Emma McLellan is a staff member from MIT and is also a print maker. Her inspirations vary, from interior wallpaper designers, deformed hybrid animals and taxidermy displays. I wasn't there for the screen printing module for semester 1. But from what I've heard and seen, it is quick but also timely, making the actual print layer apparently doesn't take too long, but there is a lot of thought and preparation that goes into it. The process again, is something I'm unfamiliar with. But what makes Emma's work different is the fact that she also paints on these prints, or between layers. Screen printing is apparently good at getting on lots of different surfaces. Over the past ten years, Emma has been working on wooden panels and paper. She also keeps visual diaries handy and collects patterned wallpaper and fabrics with the possibility of maybe using these in her future works, by combining them with images of old paintings which she has appropriated. I see her interest in certain patterns relate closely to the clothing and decorative qualities of the Victorian/renaissance era. I like how she has incorporated the two by adding the pattern to the subject's clothing. It's something I've thought about before, because that's what I think of when I see those designs as well. I just haven't seen this plan in action until now. The rest of her works that look at the manipulation of animals are also quite interestng, the wallpaper patterns fused with the silhouettes of different animals were like optical illusions, it took me a while to tell the difference between the negative space and where the subject began.
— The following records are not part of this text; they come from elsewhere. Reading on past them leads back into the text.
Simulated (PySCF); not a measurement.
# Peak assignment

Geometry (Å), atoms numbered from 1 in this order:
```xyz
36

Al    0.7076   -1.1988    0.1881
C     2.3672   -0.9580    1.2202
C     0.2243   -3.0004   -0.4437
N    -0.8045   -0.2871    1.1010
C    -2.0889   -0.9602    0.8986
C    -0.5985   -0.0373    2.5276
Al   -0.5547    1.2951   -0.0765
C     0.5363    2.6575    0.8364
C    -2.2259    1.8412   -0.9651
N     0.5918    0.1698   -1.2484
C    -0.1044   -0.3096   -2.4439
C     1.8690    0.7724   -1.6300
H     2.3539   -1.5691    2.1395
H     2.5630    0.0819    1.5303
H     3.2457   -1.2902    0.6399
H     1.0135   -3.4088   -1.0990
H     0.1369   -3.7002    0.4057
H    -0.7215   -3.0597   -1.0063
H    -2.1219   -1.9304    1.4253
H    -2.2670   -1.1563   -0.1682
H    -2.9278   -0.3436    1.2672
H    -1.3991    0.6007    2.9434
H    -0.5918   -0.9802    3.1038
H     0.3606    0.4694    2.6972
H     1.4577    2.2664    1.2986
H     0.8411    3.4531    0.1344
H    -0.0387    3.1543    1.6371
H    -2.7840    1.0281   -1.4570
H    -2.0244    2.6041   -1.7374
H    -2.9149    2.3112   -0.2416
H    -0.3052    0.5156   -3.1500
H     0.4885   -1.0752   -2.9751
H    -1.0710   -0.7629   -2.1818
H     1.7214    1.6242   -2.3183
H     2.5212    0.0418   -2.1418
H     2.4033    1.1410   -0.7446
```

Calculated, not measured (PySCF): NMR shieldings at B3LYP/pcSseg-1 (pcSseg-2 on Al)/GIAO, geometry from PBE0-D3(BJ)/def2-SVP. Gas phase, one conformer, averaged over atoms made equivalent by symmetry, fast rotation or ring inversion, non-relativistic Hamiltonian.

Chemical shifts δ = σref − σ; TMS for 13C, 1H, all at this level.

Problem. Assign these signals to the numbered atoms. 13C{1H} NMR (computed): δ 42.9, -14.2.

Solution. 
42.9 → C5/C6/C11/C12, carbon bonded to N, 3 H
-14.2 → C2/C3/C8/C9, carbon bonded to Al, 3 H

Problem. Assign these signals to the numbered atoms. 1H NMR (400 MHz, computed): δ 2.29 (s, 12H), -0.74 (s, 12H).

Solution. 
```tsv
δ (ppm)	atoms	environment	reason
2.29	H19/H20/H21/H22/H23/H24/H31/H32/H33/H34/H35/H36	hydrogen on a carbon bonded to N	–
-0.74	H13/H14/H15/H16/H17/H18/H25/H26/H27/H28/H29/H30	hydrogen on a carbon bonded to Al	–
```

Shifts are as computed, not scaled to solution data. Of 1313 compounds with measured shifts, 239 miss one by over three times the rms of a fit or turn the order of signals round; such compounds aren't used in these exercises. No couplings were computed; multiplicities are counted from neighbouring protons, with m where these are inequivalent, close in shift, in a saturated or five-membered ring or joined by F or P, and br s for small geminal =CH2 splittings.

Xavier Meade is a Mexican artist who also works in screen printing. Not only did his collection of posters come from his interest in the Cuban/Mexican revolution, I see he also had a passion for working with people from his native homeland, the poster series that came to Te Tuhi Gallery was put together by 12 artists, all from New Zealand, Mexico and Cuba. He also exhibited in all three countries.He also talked about the struggles that some of the artists faced in South America, how they had to improvise during the screen printing process because they had limited resources. Some even went as far as taking the glass window from one of their doors in order to make the print. It was inspiring to see that even though they come from a country that is behind in the latest technology they make do with what they have and are still able to produce decent posters. Xavier talked about how in Mexico, literacy is still a problem, so the storytelling with their posters have more to do with the images than the text. I think by doing this, the viewer doesn't lose focus of the cultural context, if anything it makes people think more in order to decode the meaning of the image.
"Santisima Virgen de la Barrikadas" by Xavier Meade
(You can see Xavier carries on this tradition in his own work.)
The closest I have gotten to printmaking in my own work was the very basic kind where you don't rely on the help of computers, or silkscreens. Wooden boards are used and the image is etched into it back to front with the details reversed. The results with this kind of printing however doesn't give you the result you were hoping for, the layer of ink rolled onto it may be even but you can't guarantee that all of the ink will transfer to your chosen surface. Aquatint printing would be similar to what I am talking about.
David Hockney is also a print maker, he used the aquatint method for his "Blue Guitar" series. Aquatint is a kind of printing process where the end result has a watercolour effect. From what I have seen, it starts out with a copper plate with an image etched into it. The artist will then cover this plate with acrylics or powdered resins that have been dissolved in methylated spirits and then take the plate through a small rolling machine covering the wet surface with the material they want the print on.
"Figure with Still Life" by David Hockney, 1976/77 (Etching and aquatint)
"What is this Picasso" by David Hockney, 1976/77 (Etching and aquatint)
Links
Xavier Meade
Aquatint print making process
David Hockney
Thanks Rose, some good commentary on the lectures themselves and further thoughts about the printing process. I would have liked you to develop the conversation either in the realm of the decorative (as in Emma's work) or politics (as in Xavier's), but you have chosen to talk more about the process of printing, which is interesting too.